Quite a long time ago, I determined that I would never achieve success as an artist.  Not only would I not achieve success, but that if success descended upon me from above (divine intervention, well-intentioned patron), I would not actually enjoy success as an artist.  I didn’t give up painting altogether, at least, not right away, but it has now been at least six years since I painted my last paintings, and I can honestly say that the thought of dragging out my paints and tools of creation gives me pause.  At least, it gives me pause enough to stop and consider the implications and thereafter to desist from engaging in that essentially wasteful enterprise.

Why would I create more things that no one wants, can’t be given away and I don’t want to store?  Wasteful.

Now, I am approaching that same realization with writing.  I first thought that switching from painting and drawing to writing was the answer to my dreams of being creative yet with little storage problem, no hope nor dreams of success, hence no “success baggage” that I have seen so many authors slugging around the country on promotional tours.  Well, I needn’t have worried about achieving success in writing because the world has gone the way of Twitter and my two or three page tomes often get deleted without reading because they are just ‘too long to read.’  Some readers have confessed this to me, hoping that I would get the message and either stop writing or pare my writing down to an essential sentence or two.

No one wants context.  All that is wanted is a sardonic catch-phrase or two with which to quickly summarize, encapsulate and judge.  Then, thus informed, go about pretending to ‘know’ what’s going on because the reader has a catch-phrase to bandy that conveys the requisite degree of knowledge on a subject.  A writer who hopes to capture nuance, context, understanding or to convey his appreciations of a complex, multi-dimensional environment is relegated to the dusty, mostly undisturbed space on the shelf of some antiquarian hermit who collects books and other oddities from the age of Gütenberg.

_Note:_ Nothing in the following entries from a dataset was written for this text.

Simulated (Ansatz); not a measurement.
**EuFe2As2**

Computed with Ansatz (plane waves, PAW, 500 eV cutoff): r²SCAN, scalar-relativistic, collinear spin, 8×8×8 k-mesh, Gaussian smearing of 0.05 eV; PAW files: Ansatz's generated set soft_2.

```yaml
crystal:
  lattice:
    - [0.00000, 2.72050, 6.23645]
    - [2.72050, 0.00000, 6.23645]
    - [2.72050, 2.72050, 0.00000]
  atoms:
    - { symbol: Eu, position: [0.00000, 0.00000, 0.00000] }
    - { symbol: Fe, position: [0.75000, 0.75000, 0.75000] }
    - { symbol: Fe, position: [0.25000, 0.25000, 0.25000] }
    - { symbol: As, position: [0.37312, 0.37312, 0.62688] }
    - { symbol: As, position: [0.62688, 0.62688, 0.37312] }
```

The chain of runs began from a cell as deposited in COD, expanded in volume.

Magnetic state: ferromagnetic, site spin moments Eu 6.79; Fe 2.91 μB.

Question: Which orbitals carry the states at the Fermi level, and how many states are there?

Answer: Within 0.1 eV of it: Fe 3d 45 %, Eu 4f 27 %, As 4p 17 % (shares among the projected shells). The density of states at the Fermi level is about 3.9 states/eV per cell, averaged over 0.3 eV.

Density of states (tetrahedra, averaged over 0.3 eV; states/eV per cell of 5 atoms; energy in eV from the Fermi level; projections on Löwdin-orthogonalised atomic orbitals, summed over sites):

Lately, two things have happened that have encouraged me to shun the keyboard.  The motivation for me to give up writing came not from disgruntled readers, nor from ‘gruntled’ readers for that matter, but from myself.  I’m making too many mistakes that slip by me unnoticed.

I have never been a grammarian.  I think I get the gist of grammarian principles, but that is about as far as my knowledge goes.  Mainly, I hope to be able to make my meaning clear using word-choice, punctuation and emphasis to convey meaning.  But I have recently had two mistakes that mortified me when I later read them and realized that my computer has no ‘unsend’ key.

One error was a simple misplaced modifier, the other was a homophonic error (one word that sounds exactly like another word but the two words are not the same and have two different meanings).

There is a difference in meaning between the below two sentences.

1) I was studying to become an art teacher at Southern.
(Herr Professor, I presume.)
2) I was studying at Southern to become an art teacher.
(Kindergarten or above.)

If a writer can’t instantly pick up the essential difference between these two sentences and choose the correct one, what could be the worth of his writing?

The other mistake turned out to be quite funny when I read it as my lower jaw sank to approach the keyboard and my forehead slap nearly knocked me out, but happily missed hitting my bulging eyeballs.

I wrote (and sent) a sentence like, “I found my piece in a rowhouse setting in the city.”   In truth, I suppose one might say that though my intention of saying “I found my peace…” might well have been read that way anyhow, the actual meaning of the sentence could also be said to be true, (all apologies to my girlfriend).  Despite the sentence’s effectiveness as a double entendre, it was not intended to be one.  It was a bona fide mistake for which I take full responsibility.  My failure to pick this one up during proofreading may indicate that my mind is preparing itself to be ‘cared for’ by others as it disintegrates into not caring about anything.

I must keep in mind a kind of affirmation suggested by Brené Brown, “I’m imperfect but I am wired for struggle and I am worthy of love and belonging.  I am enough.”

I’m not sure which baseball great said, “We musta made the wrong mistake!”  I suspect that it is properly attributed to Yogi Berra, but it might well have come from Casey Stengle instead.  My errant sentence was just that, a case of having made the wrong mistake.

All of the foregoing brings me to the point of sharing some of my interest in baseball.  What a great game it is!  When people hear that quote, “We musta made the wrong mistake,” many assume that it was uttered by some Bozo who had no means of understanding the apparently self-contradictory essence of what he was saying.  But no.  Whether it was Berra or Stengle, it came from the lips of a baseball great who probably really meant what he said.

In baseball I have seen many intentional ‘mistakes.’  Mistakes sometimes fool the opposing players into taking actions that lead their team away from victory.  I have seen a centre fielder park himself in position to catch a high fly ball even though he didn’t have a hope of catching the ball that had been hit too far for him to catch.  That ‘mistake’ caused a baserunner to hold himself on base, unsure of what he was seeing in the outfield.  The ball dropped well behind the centre fielder, but it was quickly scooped up by the right fielder and tossed into the infield for a forced out at second base.

Another example of an intentional mistake I saw occurred with runners on first and third.  The first base runner took off in an attempt to steal second, but stumbled and fell along the base path.  It was a ‘mistake’ that drew the fielding team into a rundown attempt between first and second.  Meanwhile, the runner on third base stole home!  The trip and fall was not really a mistake at all, it only appeared to be a mistake.  It was the right mistake.  The fielding team made the wrong mistake.

Alas, I can’t promise to give up writing despite my many mistakes, right and wrong.  I’ll try to write less often, though I am disinclined to write fewer words.  If I want to convey my response to a coloured glass orb upon which dust has settled, yet has been touched by the hands of a child whose fingers have lifted small circles of dust from its surface, I need a lot of words to convey the full image.  Fewer words would be inadequate.

But enough of this pap!  May you make all the right mistakes today and always!